SPRINGFIELD, Ill. (AP) — Illinois senators’ attempt to break a budget stalemate Wednesday did not bode well for ending the nation’s longest state-budget drought since World War II, but Republicans and Democrats say they will continue negotiating nevertheless.

Losing patience with skittish Republicans, Senate President John Cullerton ordered up votes on pieces of legislation that make up the so-called “grand bargain” he negotiated with Minority Leader Christine Radogno. Of four called, three noncontentious measures won overwhelming approval. But support came solely from majority Democrats on legislation that’s supposed to win bipartisan support.

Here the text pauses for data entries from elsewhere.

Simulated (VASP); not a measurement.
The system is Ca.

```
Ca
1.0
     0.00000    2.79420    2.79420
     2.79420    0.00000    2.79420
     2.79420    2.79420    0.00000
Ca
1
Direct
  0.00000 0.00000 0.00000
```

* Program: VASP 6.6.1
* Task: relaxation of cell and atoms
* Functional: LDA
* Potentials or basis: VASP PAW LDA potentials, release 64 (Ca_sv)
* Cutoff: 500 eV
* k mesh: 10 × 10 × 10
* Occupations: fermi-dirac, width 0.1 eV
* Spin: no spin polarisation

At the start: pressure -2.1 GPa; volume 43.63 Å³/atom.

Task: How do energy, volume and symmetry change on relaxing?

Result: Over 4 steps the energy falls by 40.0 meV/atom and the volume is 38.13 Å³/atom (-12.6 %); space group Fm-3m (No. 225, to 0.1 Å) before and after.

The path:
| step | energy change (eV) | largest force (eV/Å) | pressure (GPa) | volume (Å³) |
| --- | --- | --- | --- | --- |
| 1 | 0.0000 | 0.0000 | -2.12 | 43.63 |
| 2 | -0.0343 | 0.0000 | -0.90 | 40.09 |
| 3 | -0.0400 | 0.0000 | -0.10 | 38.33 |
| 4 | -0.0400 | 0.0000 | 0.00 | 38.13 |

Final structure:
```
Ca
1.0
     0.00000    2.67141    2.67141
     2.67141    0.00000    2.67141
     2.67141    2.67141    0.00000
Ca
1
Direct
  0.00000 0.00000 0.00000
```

Cullerton, a Chicago Democrat, noted the Senate had twice reneged on promised January votes to strike a bold stance that there’s a way out of the two-year logjam between Democratic legislative leaders and GOP Gov. Bruce Rauner. He said it was time for action.

Republican Radogno, of Lemont, accused Cullerton of a “breach of our agreement,” arguing the whole package was supposed to be ready before counting any votes.

“When are we going to do this if we don’t do it today?” Cullerton asked. “Let’s vote.”

Sen. Terry Link, a Waukegan Democrat, acknowledged talks will continue. And despite tense debate, Cullerton conferenced privately with Radogno on the floor after the Senate adjourned.

It’s unlikely there will be additional floor action Thursday when the Senate returns. It’s the last work day scheduled before Rauner delivers his plan Wednesday for the budget year that begins July 1.

It will be the first-term governor’s third budget plan without any becoming law. The state has been without an annual spending plan since July 2015. 

Rauner has insisted on structural changes to improve the business climate, reduce union power and curtail politicians’ influence. Democrats — notably House Speaker Michael Madigan of Chicago — have resisted, saying the state needs to increase taxes and cut spending first to drive down a multibillion-dollar deficit.

The Senate package includes an income-tax increase and proposals to meet Rauner’s agenda such as cost-saving changes to the workers’ compensation program and a freeze on local property taxes. But Senate Republicans have balked at putting “yes” votes on a tax increase, particularly because other plans, such as the one on workers’ compensation, are not yet to their liking.

“There are parts of this package that are not yet settled,” Radogno said. “By cutting loose parts of that package, we’re basically taking the other issues off the table and saying there’s no longer any way to approve those.”

Senators approved portions of the plan on which there’s widespread agreement: eased methods for eliminating superfluous local governments, streamlined state purchasing and more flexibility for cities to use sales tax revenue to pay off specific construction projects.

The lone measure that failed was a comprehensive pension-program overhaul Cullerton has pushed for years. He introduced it Wednesday as being Rauner-endorsed. He said the governor repeatedly asks him, “Where’s your bill? Vote on your bill.” It failed 18-29 and Radogno claimed she was blindsided.

Radogno said Cullerton advised her of votes on what she described as “low-hanging fruit” but broke his word by calling for them on the pension measure.

Rauner spokeswoman Catherine Kelly did not immediately respond to a request for comment. 

Democrats said they need answers for exasperated taxpayers.

“We cannot sit here and not do anything anymore,” Sen. Iris Martinez, a Chicago Democrat, said after the action. “I’ve got to go back home and explain to my constituents that we are starting the process.”